Headline News

Hydro One ombudsman to visit Bancroft

September 29, 2016

By Sarah Sobanski

Hydro One ombudsman Fiona Crean is coming to Bancroft.

Crean will visit the Royal Canadian Legion Branch 181 on Oct. 6 to hear residents’ concerns about Hydro One including billing, transparency and customer service issues. She will deal with both individual and systemic concerns so that she can return to Hydro One proceed with investigations that she said could lead to fixing problems with thousands of customers at a time.

“I’m doing this all over the province. As an ombudsman, I have the power to investigate. I have unfettered access to all information in the company. I can go in, I can look at files [and] I can make requests for anything that I think is relevant. But at the end of the day I only have the power to recommend,” said Crean.

She added, “This office is new to Hydro One. I’m separate from management and administration. I report to the board of directors. My job is to hear complaints from members of the public about service from Hydro One. Things they think are unfair ranging from collections, to smart meters not reading, to forestry and not cutting down trees properly.”

When Hydro One started selling its shares, and took the company public, it meant that the Ontario ombudsman no longer had the authority to investigate complaints of customer billing issues or customer service complaints. Many issues have arisen since then, which Crean now has the authority to investigate.

Crean told the Bancroft This Week that she has run into large problems before between Hydro One and its customers. For example one area’s density was misclassified.

“I’m going to answer you in the theoretical, but human error happens,” explained Crean when asked why billing issues have become such prominent problem in rural Ontario. She gave an example of when these happenings have occurred before. “The Ontario ombudsman who no longer has jurisdiction over Hydro One, which is why I’m here, investigated the introduction of a new computer system for billings and it was a fiasco. People were getting billings of $20,000 instead of $200 and that was a systemic failure of the new billing system which they fixed.”

After the Fix Hydro Put Food in the Budget protest last weekend, Crean wanted to respectfully point out exactly what an ombudsman can mean for Bancroft’s Hydro One customers.

“I respect [people’s] right to protest, I respect their right to be anti-privatization, but I want to make sure that people who are coming to this event understand what they can expect. There are two things that I cannot do, and no ombudsman could ever do, and one is the electricity rates themselves because they are set by the Ontario Energy Board. The second issue I cannot deal with is the privatization of part of Hydro One because that is a public policy decision at Queen’s Park.”
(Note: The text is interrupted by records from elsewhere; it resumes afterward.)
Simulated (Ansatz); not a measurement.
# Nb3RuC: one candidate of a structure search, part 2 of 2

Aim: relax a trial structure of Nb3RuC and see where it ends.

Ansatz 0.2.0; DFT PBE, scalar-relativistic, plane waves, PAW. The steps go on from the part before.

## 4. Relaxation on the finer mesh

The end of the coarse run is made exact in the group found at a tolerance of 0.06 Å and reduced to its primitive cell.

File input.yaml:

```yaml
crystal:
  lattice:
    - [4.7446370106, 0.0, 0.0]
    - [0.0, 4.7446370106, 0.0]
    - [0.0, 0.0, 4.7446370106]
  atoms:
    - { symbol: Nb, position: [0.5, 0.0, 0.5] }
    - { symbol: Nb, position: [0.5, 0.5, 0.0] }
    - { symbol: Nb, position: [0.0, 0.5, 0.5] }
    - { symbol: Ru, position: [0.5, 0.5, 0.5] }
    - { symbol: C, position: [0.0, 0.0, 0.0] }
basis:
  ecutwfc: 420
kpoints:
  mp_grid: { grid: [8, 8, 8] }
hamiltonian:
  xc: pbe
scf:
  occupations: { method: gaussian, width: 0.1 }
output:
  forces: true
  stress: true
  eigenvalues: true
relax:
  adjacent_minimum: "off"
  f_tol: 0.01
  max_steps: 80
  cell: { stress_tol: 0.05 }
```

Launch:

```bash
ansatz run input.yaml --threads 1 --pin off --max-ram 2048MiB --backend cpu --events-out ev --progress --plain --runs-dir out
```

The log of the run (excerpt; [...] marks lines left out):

The event will begin at 6:30 p.m.

“The event is open to all residents of our communities in and around Bancroft, not just chamber members,” said general manager for the Bancroft and District Chamber of Commerce Greg Webb, who is working with other community members to bring the event to Bancroft. “Understanding the issues with billing, smart meters and customer service, we believed it was important to us to provide this opportunity to the general public free of charge.”

“It’s a good opportunity for people to know that this office exists and if they feel that they’ve been mistreated by the company they can come to me,” said Crean.